From Casetext: Smarter Legal Research

Hilson v. Ouzts

United States Court of Appeals, Fifth Circuit
Apr 3, 1970
425 F.2d 219 (5th Cir. 1970)

Opinion

No. 29216. Summary Calendar.

April 3, 1970.

Howard Moore, Jr., Peter E. Rindskopf, Atlanta Ga., T.M. Jackson, Macon, Ga., Jack Greenberg, Norman J. Chachkin, James M. Nabrit, III, New York City, for plaintiffs-appellants.

Albert P. Reichert, Macon, Ga., Thomas A. Hutcheson, Sandersville, Ga., for defendants-appellees.

Before BELL, AINSWORTH and GODBOLD, Circuit Judges.


This case is placed on the Summary Calendar for disposition without oral argument under local Rule 18 of this Court, full briefing and reproduction of the necessary record on appeal having been made.

In this school desegregation case involving Washington County, Georgia, schools, we have heretofore rendered our decision, 5 Cir., 1970, 421 F.2d 632, in which we reversed and remanded with directions to the District Court to enter an order giving effect to the recent decisions of the Supreme Court of the United States and this Court, namely, Alexander v. Holmes County Board of Education, 1969, 396 U.S. 19, 90 S.Ct. 29, 24 L.Ed.2d 19; United States v. Hinds County School Board, 5 Cir., 1969, 417 F.2d 852; and Singleton v. Jackson Municipal Separate School System (and consolidated cases en banc), 5 Cir., 1969, 419 F.2d 1211. We also called attention to the pendency of Carter v. West Feliciana Parish School Board, and the possibility of the Supreme Court requiring complete student desegregation by February 1, 1970. Carter has now been decided, 1970, 396 U.S. 290, 90 S.Ct. 608, 24 L.Ed.2d 477, and required complete student desegregation by February 1, 1970.

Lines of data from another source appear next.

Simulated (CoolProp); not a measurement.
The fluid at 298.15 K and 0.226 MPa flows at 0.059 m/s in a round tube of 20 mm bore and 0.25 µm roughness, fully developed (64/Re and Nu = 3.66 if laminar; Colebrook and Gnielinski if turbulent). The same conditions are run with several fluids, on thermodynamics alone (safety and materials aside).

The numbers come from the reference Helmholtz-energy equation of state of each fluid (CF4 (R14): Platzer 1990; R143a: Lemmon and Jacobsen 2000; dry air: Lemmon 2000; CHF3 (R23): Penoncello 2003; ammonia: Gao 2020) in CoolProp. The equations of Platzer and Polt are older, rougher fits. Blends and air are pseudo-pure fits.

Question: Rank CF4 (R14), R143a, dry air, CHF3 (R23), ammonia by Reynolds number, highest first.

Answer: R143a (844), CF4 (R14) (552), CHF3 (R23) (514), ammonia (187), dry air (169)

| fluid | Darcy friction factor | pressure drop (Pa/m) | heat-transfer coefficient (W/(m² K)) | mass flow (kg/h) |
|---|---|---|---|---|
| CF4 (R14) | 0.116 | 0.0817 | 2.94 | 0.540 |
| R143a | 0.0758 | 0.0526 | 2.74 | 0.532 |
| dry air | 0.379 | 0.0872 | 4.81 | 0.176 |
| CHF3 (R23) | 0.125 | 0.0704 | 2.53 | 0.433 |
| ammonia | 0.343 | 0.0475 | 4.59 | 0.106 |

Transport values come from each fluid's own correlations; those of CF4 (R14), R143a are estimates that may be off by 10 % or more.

The District Court has again considered the matter and has entered an order approving a freedom of choice plan in which only 44 black students are attending formerly all-white schools and 85 white students attend the formerly all-black T.J. Elder High School for Vocational Training though regularly enrolled in Washington County High; they attend T.J. Elder for only a half day every day. The Washington County School System has 5,270 pupils of which approximately two-thirds are black.

It is apparent that the plan approved by the District Court does not comply with Green v. County School Bd. of New Kent Co., Va., 1968, 391 U.S. 430, 88 S.Ct. 1689, 20 L.Ed.2d 716, and numerous decisions of this Court. See, e.g., Hall v. St. Helena Parish School Board, 5 Cir., 1969, 417 F.2d 801; United States v. Hinds County School Board, 5 Cir., 1969, 417 F.2d 852.

It is necessary, therefore, that we again reverse and remand this case "with directions that the District Court proceed promptly to consider the issues before it and to decide the case consistently with Alexander v. Holmes County Board." See Northcross v. Board of Education of the Memphis, Tennessee City Schools, 1970, 397 U.S. 232, 90 S.Ct. 891, 25 L.Ed. 246. See also Bivins v. Bibb County Board of Education and Thomie v. Houston County Board of Education, 5 Cir., 1970, 424 F.2d 97. It is pertinent to note that the School Board had proposed a new plan of desegregation, pursuant to our former decision, which plan was withdrawn, however, by the Board when the District Court approved the Bibb County and Houston County plans. The action we take here disposes of appellants' pending motion for summary reversal. Appellants' motion for attorney's fees is denied.

Reversed and remanded with directions.


Summaries of

Hilson v. Ouzts

United States Court of Appeals, Fifth Circuit
Apr 3, 1970
425 F.2d 219 (5th Cir. 1970)
Case details for

Hilson v. Ouzts

Case Details

Full title:James E. HILSON, a minor, et al., Plaintiffs-Appellants, v. W.B. OUZTS…

Court:United States Court of Appeals, Fifth Circuit

Date published: Apr 3, 1970

Citations

425 F.2d 219 (5th Cir. 1970)

Citing Cases

United States v. Board of Education of Webster County, Georgia

Five black students (less than 1% of the blacks in the system) chose Webster, where they made up less than 4%…

Spangler v. Pasadena City Board of Education

" Among the numerous cases in which Courts of Appeals have found "freedom of choice" plans unacceptable are…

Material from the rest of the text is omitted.